How did the 'man in the moon' get there?

Doyle Rice
USA TODAY

The 'man in the moon' who has fueled mythology and watched over sleeping children for millennia is actually the product of a gargantuan space collision billions of years ago.

For centuries, people gazing at the nighttime orb have imagined faces or rabbits or a man carrying a sack.

Grooves and gashes associated with the Imbrium Basin on the moon have long been puzzling.

Those intriguing dark splotches on the moon  are actually the scars made by giant space rocks that battered the lunar surface billions of years ago.

Scientists already knew a huge space rock created the right eye of the fabled "man in the moon" --  actually a crater known as the "Mare Imbrium," Latin for "sea of showers" --  but they had no idea how big.

A new scientific report published Wednesday contends that an asteroid roughly the size of New Jersey slammed into the moon some 3.8 billion years ago. The asteroid at 150 miles across is about 10 times bigger than previous estimates.

“We show that Imbrium was likely formed by an absolutely enormous object, large enough to be classified as a 'protoplanet',” said Pete Schultz, professor of Earth, environmental and planetary sciences at Brown University, and lead author of the study.

The study appeared in the British journal Nature.

To conduct his experiments, Schultz used a giant 14-foot cannon from NASA that fires small projectiles at up to 16,000 mph, in order to replicate what happened on the moon billions of years ago.

He found that grooves around the crater were likely formed by chunks of the asteroid that sheared off on first contact with the lunar surface. The grooves created by the chunks allowed Schultz to estimate the size of the asteroid.

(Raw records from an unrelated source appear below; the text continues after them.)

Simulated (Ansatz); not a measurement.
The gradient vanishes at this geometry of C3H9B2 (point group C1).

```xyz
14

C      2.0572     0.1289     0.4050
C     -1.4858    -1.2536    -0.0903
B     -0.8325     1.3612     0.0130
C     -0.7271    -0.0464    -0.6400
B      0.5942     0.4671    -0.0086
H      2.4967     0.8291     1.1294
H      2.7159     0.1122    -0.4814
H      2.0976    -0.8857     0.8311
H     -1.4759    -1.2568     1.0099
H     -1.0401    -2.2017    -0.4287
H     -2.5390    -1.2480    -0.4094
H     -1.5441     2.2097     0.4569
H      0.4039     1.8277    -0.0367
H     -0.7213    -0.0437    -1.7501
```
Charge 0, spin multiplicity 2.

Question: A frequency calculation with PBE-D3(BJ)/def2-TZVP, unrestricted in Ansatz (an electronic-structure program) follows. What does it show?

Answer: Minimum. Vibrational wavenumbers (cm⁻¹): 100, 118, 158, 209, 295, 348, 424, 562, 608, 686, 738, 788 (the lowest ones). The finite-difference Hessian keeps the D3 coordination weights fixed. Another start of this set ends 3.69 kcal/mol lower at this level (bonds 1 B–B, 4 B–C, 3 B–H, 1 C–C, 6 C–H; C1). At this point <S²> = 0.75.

The asteroid was so big that pieces of it escaped the moon to blast other bodies in the solar system.

"More than half of the asteroid was destroyed after hitting the moon," Schultz said.  "A portion, however, would have escaped lunar gravity and sent into orbit around the sun, becoming a new group of Earth-moon-crossing objects."

Those asteroid bits "would have re-collided with both the Earth and the moon," he said.

Ouch! The man in the moon didn't enjoy the arrival of a rocket ship in a scene from the 1902 French film 'Le Voyage dans la lune' (A Trip to the Moon)

The study results also imply that the storm of asteroids that blitzed the inner planets such as Mercury, Mars and Earth four billion years ago was even more violent than previously supposed.

Earth dwellers no longer have to worry about collisions of this magnitude anymore: All of the giant objects are gone, Schultz said, and the last big impact on the moon was about 3.78 billion years ago.

“The moon still holds clues that can affect our interpretation of the entire solar system,” he said. “Its scarred face can tell us quite a lot about what was happening in our neighborhood 3.8 billion years ago.”